It has already been said that more than a hundred thousand sorcerers have been executed in Europe. Philosophy alone has at length cured men of this abominable delusion, and has taught judges that they should not burn the insane.


GOD—GODS.

SECTION I.

The reader cannot too carefully bear in mind that this dictionary has not been written for the purpose of repeating what so many others have said.

The knowledge of a God is not impressed upon us by the hands of nature, for then men would all have the same idea; and no idea is born with us. It does not come to us like the perception of light, of the ground, etc., which we receive as soon as our eyes and our understandings are opened. Is it a philosophical idea? No; men admitted the existence of gods before they were philosophers.

Whence, then, is this idea derived? From feeling, and from that natural logic which unfolds itself with age, even in the rudest of mankind. Astonishing effects of nature were beheld—harvests and barrenness, fair weather and storms, benefits and scourges; and the hand of a master was felt. Chiefs were necessary to govern societies; and it was needful to admit sovereigns of these new sovereigns whom human weakness had given itself—beings before whose power these men who could bear down their fellow-men might tremble. The first sovereigns in their time employed these notions to cement their power. Such were the first steps; thus every little society had its god. These notions were rude because everything was rude. It is very natural to reason by analogy. One society under a chief did not deny that the neighboring tribe should likewise have its judge, or its captain; consequently it could not deny that the other should also have its god. But as it was to the interest of each tribe that its captain should be the best, it was also interested in believing, and consequently it did believe, that its god was the mightiest. Hence those ancient fables which have so long been generally diffused, that the gods of one nation fought against the gods of another. Hence the numerous passages in the Hebrew books, which we find constantly disclosing the opinion entertained by the Jews, that the gods of their enemies existed, but that they were inferior to the God of the Jews.

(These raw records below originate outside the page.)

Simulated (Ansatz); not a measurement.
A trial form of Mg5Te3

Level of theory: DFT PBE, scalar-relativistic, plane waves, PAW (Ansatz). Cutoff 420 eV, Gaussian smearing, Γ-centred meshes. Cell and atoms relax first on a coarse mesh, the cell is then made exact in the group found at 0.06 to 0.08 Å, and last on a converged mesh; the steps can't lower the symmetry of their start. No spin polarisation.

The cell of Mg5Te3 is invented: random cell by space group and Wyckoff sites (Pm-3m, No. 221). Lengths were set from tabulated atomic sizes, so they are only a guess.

Meanwhile, in the great states where the progress of society allowed to individuals the enjoyment of speculative leisure, there were priests, Magi, and philosophers.

Some of these perfected their reason so far as to acknowledge in secret one only and universal god. So, although the ancient Egyptians adored Osiri, Osiris, or rather Osireth (which signifies this land is mine); though they also adored other superior beings, yet they admitted one supreme, one only principal god, whom they called "Knef", whose symbol was a sphere placed on the frontispiece of the temple.